Combating Sediment Pollution in Our Waterways
by Jessica Pinto, Erosion Control Specialist
During spring in NJ rain is abundant! This life-giving rain provides needed water to the many awakening plants in our gardens, on our farms and to our natural lands. However, when precipitation falls over the bare soils of an active construction site this may result in sediment tracking, unless the proper controls are in place. As construction vehicles move on and off the job site, soil sticks to the massive truck tires and is easily tracked out onto roadways. Once on the impervious asphalt surface, the soil is easily washed into the local storm sewer infrastructure and in some cases into our surface waters. To combat this threat of nonpoint source pollution to our waterways and minimize the havoc it can wreak on our infrastructure, the District technical staff enforce the Standard for Stabilized Construction Access of the New Jersey Soil Erosion and Sediment Control Standards.
As per the Standard, the purpose of a stabilized construction access is to reduce the tracking or flowing of sediment onto paved roadways. In addition, oils, greases, and diesel fuels can become mixed with sediment during construction and may also migrate into the offsite drainage system where they may enter directly into a waterway. By preventing or minimizing the tracking of sediments onto paved areas, a significant reduction in construction related hydrocarbon pollution is achieved.

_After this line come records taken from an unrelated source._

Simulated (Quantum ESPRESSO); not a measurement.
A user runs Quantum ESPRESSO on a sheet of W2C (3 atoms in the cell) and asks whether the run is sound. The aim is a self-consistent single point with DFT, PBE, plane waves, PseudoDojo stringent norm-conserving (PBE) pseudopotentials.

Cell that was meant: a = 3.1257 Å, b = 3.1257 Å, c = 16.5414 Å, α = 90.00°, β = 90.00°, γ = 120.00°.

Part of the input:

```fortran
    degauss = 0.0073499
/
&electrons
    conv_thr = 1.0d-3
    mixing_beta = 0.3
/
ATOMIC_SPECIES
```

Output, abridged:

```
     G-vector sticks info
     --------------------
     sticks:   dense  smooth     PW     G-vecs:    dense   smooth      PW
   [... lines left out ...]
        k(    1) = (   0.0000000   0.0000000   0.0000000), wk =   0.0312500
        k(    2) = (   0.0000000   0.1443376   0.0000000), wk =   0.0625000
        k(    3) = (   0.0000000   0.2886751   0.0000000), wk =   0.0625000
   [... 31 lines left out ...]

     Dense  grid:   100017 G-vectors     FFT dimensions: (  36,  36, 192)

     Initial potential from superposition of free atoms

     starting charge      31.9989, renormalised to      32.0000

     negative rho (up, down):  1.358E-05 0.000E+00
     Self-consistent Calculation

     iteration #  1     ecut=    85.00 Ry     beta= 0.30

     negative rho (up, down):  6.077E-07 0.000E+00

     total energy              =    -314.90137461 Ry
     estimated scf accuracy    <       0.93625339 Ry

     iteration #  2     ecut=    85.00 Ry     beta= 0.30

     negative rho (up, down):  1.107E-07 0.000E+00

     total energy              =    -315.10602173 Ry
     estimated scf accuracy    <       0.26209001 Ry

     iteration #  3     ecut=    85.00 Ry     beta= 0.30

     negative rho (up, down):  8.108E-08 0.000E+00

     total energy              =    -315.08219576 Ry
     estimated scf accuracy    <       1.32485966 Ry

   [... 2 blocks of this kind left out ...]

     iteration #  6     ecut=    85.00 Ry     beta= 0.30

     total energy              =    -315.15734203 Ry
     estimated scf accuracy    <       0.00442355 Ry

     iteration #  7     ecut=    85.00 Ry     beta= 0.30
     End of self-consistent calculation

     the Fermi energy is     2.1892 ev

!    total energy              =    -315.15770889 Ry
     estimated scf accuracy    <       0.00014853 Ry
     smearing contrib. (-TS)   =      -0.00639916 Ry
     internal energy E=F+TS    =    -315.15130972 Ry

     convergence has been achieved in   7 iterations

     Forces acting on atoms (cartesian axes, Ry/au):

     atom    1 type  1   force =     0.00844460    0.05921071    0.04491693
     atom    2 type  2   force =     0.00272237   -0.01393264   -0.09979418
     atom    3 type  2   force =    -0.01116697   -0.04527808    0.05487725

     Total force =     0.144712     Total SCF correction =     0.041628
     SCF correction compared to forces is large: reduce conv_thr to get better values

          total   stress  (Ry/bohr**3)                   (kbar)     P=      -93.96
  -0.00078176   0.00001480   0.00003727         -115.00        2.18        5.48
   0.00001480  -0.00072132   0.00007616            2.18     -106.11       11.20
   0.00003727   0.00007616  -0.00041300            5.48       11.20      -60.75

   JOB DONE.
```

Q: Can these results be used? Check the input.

Stone used as a stabilized construction access transition shall be clean, crushed, and angular. The stone size shall be a minimum of 1 to 2 ½ inches and laid 6 inches thick. The stone must be no less than the full width of the entrance to the site and shall be a minimum of 50 feet long. For sites with fine grained soils and/or steeper slopes the stone entrance shall be a minimum of 100 feet long. Equally important to proper installation based on the design criteria is maintenance of the stone. The entrance shall be maintained in a condition which will prevent tracking or flowing of sediment onto roadways. This may require periodic top dressing with additional stone or additional length to the entrance as conditions demand.
All sediment spilled, dropped, washed, or tracked onto roadways (public or private) or onto other impervious surfaces must be removed immediately. Where accumulation of dust/sediment is inadequately cleaned or removed by conventional methods, a power broom or street sweeper will be required to clean paved or impervious surfaces. Staff at the Ocean County Soil Conservation District require construction sites with certified plans to install and maintain stabilized construction access while the site is under construction, minimizing the amount of soil leaving the site through tracking and flowing. This effort helps to maintain our environment, natural resources and infrastructure.